On 08/07/11 16:55, Arnd Bergmann wrote:
but there is a problem using three or more. However, the performance is still basically constant, so the card is doing something smart. It's probably using the new Sandisk trick with SLC and MLC areas. On the one hand, this is
ah, so the journaling of ext3 *should* not be a problem, right?
The journaling normally makes things worse, but by how much depends on the card characteristics. Sometimes it's almost nothing, sometimes it's orders of magnitude. In this case, the answer is probably "noticeable, but not drastic".
good news, because the card doesn't behave that badly, on the other hand it's not easy to measure and the baseline of 2 MB/s is rather slow.
I see. So this means aligning to 4MB is a good thing? Or does this simply mean i can write 2 blocks at once?
4 MB alignment is always the right thing.
It's still not all that bad. If you want to try other things, first of all try the same with the class 10 card. Also, add the '--random' flag to see if it changes anything. Any measurements with '--random' are more likely to be useful than those without, but it may be that the class 10 card won't like that argument and becomes extremely slow.
our class10 is a transcend card, so making tests with this card is like comparing apples with pears i think. maybe the quality of that card is also not the best. we try to get a class6 and class10 sandisk
Transcend cards vary extremely in their quality. Even comparing two Transcend cards with identical labels can sometimes be apples and oranges (or pears). Some that I've seen are quite ok, others are absolutely horrible.
If you want to experiment more with flashbench, I suggest trying the transcend card first, it will give you much more understandable results, because in my experience the controllers are so much simpler there.
ok, will try that monday and send results..
but what --random does, isn't that more likely what a normal system does on the SD card when i have /var and swap on the SD card? so this means it is quite normal that it will be very slow, is it?

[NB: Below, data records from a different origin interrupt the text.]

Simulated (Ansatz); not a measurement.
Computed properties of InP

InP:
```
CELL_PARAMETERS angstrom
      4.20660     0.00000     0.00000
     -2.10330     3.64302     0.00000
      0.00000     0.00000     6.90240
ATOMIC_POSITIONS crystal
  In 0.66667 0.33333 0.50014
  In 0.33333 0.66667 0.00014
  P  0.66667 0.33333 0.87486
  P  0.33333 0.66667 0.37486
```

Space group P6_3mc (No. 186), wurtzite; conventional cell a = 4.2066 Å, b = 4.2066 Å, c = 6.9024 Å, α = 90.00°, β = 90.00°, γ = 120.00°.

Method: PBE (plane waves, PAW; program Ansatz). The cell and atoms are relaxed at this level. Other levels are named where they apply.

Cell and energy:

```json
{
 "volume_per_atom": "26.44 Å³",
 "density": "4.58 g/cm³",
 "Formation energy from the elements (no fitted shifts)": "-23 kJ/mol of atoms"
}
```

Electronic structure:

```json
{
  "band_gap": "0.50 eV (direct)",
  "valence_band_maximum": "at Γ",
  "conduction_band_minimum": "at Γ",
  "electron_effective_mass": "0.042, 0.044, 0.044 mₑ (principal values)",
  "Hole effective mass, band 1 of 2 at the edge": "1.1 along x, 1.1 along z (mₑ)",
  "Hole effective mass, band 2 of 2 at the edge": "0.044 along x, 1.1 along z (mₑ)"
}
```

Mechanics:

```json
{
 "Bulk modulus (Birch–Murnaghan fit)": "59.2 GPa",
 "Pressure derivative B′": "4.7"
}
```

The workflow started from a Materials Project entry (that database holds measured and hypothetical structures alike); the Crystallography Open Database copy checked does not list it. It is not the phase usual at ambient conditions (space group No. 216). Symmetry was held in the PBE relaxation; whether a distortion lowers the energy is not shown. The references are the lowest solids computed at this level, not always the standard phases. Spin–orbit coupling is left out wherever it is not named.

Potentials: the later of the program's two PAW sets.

Yes. If the card is this bad at random access, it won't work well with Linux at all. You can either try to get a better card right away, or continue figuring out what the card actually does. It's getting quite interesting here, I think.
same test with --random:
./flashbench -O --open-au-nr=2 --random /dev/mmcblk0p3 4MiB 839K/s 2MiB 3.26M/s 1MiB 8.7M/s 512KiB 1.48M/s 256KiB 731K/s 128KiB 952K/s 64KiB 1.18M/s 32KiB 594K/s 16KiB 356K/s
i guess i should align to 1MB then?
No, different issue. This card is rather tricky and what it probably does is clean during long writes after smaller writes. If you do "./flashbench -O --open-au-nr=2 --random /dev/mmcblk0p3 --blocksize=$[1024*1024]" a few times repeatedly, it should get better at the second or third run. You can normally ignore any odd results in the first one or two rows of a test run for this reason.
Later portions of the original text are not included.